D H Lawrence
Born on 11th of September 1885
Died on 2nd of March 1930
Quotes from D H Lawrence
'Catholics are just protestants'... More
It is a testament to the prudish nature of the society that David Herbert Lawrence existed in that he continues to be known not for the quality of Lady Chatterley’s Lover, but for the furore that surrounded its posthumous publication in 1960. The resultant obscenity trial threatened to eclipse the likes of Sons And Lovers and The Rainbow (despite the controversy Lawrence had already courted thanks to accusations he was a chauvinist), and he spent much of his life being persecuted for the sexual content of his works, but in today’s much more permissive society he is considered a progressive voice and forward-looking thinker.
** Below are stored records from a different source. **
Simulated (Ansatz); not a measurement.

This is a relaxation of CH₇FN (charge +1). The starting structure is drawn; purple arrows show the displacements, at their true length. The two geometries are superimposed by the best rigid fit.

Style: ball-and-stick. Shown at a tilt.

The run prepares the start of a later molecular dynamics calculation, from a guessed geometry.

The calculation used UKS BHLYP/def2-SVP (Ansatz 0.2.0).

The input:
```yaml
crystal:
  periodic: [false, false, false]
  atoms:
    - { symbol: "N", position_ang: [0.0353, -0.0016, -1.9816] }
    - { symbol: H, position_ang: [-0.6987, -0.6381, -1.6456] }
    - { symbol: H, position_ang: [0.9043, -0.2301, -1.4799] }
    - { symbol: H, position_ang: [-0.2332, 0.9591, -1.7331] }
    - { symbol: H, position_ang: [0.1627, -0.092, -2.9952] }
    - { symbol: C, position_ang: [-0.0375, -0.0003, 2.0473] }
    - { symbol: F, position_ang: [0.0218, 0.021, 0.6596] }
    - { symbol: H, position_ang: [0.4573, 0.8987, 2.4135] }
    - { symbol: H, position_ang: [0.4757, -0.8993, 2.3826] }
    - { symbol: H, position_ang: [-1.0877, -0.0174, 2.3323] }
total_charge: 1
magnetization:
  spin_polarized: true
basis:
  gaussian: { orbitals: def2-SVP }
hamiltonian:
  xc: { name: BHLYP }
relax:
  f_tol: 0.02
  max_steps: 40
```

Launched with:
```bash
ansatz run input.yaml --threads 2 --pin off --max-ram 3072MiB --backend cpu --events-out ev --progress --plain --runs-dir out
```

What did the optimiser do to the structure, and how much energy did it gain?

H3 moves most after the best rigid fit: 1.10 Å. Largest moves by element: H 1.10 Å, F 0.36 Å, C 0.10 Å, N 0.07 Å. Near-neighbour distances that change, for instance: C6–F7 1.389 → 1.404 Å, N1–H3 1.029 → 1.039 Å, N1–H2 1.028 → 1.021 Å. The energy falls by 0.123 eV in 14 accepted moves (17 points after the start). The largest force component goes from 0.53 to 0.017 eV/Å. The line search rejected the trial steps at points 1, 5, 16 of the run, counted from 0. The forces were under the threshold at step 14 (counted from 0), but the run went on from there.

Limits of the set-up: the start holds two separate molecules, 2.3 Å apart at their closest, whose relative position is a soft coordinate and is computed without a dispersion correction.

Born in Nottinghamshire in 1885 to a miner father and schoolteacher mother, Lawrence moved to London at 23. As his early career as a writer took off with the publication of The White Peacock, The Trespasser and later Sons And Lover’, the First World War broke out and he was embroiled in a series of controversies – one of which resulted in Lawrence being accused of being a German spy – leading him to take a period of voluntary exile from England. Sojourns in America and finally in Italy proved to be much calmer and allowed him to concentrate on producing arguably his best work, as well as starting to express himself through painting. Immediately after his death in France in 1930 his obituaries were almost universally negative, perhaps because of the outré sexual imagery in his writing, but his enduring legacy remains that of an impassioned, talented writer.